Monthly Project Statistics
Introduction
Monthly project statistics include file uploads and downloads by various users for each project over the course of a month. At the start of each month, statistics from the previous month are calculated and made accessible via statistics APIs to admins and users with read permissions on a project.
Current System
In Synapse we record all the file upload and download events and monthly file upload and download is calculated for each project by distinct users.
Each file upload and download event is captured by FileEventRecordWorker and sent to a kinesis stream, which stores the data in S3 in queryable Parquet format. The file event can be queried using <Env><Stack>firehoselogs.fileuploadsrecords and <Stack>firehoselogs.filedownloadsrecords Glue tables in Athena. As we changed the data warehouse architecture the same data is also available in warehouse.filedownloadrecords and warehouse.fileuploadrecords.
StatisticsMonthlyStatusWatcherWorker identifies unprocessed months for project statistics and initiates a processing request by sending a message to a queue, allowing the processing to begin for the specified object type and month.
StatisticsMonthlyWorker retrieves the message from queue and processes it. This worker executes the Athena query for file upload and file download statistics and stores the results in the STATISTICS_MONTHLY_PROJECT_FILES table of the Synapse main database.

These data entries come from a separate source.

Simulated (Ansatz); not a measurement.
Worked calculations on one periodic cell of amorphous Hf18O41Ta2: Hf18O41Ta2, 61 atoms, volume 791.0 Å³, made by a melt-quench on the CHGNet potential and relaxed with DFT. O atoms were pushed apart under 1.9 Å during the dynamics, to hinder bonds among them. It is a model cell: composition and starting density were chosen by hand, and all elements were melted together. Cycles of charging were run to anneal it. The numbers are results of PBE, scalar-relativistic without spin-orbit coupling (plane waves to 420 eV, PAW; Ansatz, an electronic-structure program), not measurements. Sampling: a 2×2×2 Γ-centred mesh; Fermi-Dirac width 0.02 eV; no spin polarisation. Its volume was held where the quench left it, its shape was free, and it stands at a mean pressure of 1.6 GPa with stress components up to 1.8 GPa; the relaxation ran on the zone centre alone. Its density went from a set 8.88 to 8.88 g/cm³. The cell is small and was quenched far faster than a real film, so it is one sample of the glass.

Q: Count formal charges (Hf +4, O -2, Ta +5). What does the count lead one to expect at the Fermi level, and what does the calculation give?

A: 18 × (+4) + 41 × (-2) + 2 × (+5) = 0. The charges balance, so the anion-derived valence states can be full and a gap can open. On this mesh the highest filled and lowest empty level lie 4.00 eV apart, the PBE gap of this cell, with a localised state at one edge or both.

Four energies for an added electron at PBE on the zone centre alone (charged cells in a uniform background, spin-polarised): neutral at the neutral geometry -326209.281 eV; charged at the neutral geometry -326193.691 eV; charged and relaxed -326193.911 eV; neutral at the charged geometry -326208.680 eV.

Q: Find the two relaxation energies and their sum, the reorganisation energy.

The Synapse users who are admins or have read permissions on a project can access the statistics with https://rest-docs.synapse.org/rest/POST/statistics.html
Synapse data warehouse
The architecture of the Synapse data warehouse has been revised. All raw data is now stored in S3 in JSON format, while processed data is stored in a queryable PARQUET format. The monthly project statistics should be calculated from Processed Parquet files.
Synapse Integration support for Third-Party Services
Synapse offers integration support to third-party services. The basic idea here is that the calculation and management of statistics and making them available to users should be implemented by third party. Third party services can follow the following processes to achieve this.
Pre-calculate the project statistics and store the statistics in S3, database table or any other suitable storage.
The third party App will connect to Synapse via single sign-on(OAuth) to authenticate user. Once authenticated, the Synapse API will provide access token in response.
Using the access token retrieved in Step 2, the third party service will connect to Synapse API https://rest-docs.synapse.org/rest/GET/entity/id/permissions.html to get UserEntityPermissions.
Using the UserEntityPermissions response, the third party app can verify user permission on entity and provide monthly project statistics to the user, if eligible.
Why hybrid approach will not work efficiently?
If the third party is only responsible for calculating the statistics while the Platform team is responsible for building the API that displays these statistics to users, a dependency between the two teams will be established. This arrangement necessitates meticulous implementation and communication for every change. Any release from one team could potentially disrupt the API if not properly coordinated with the other team.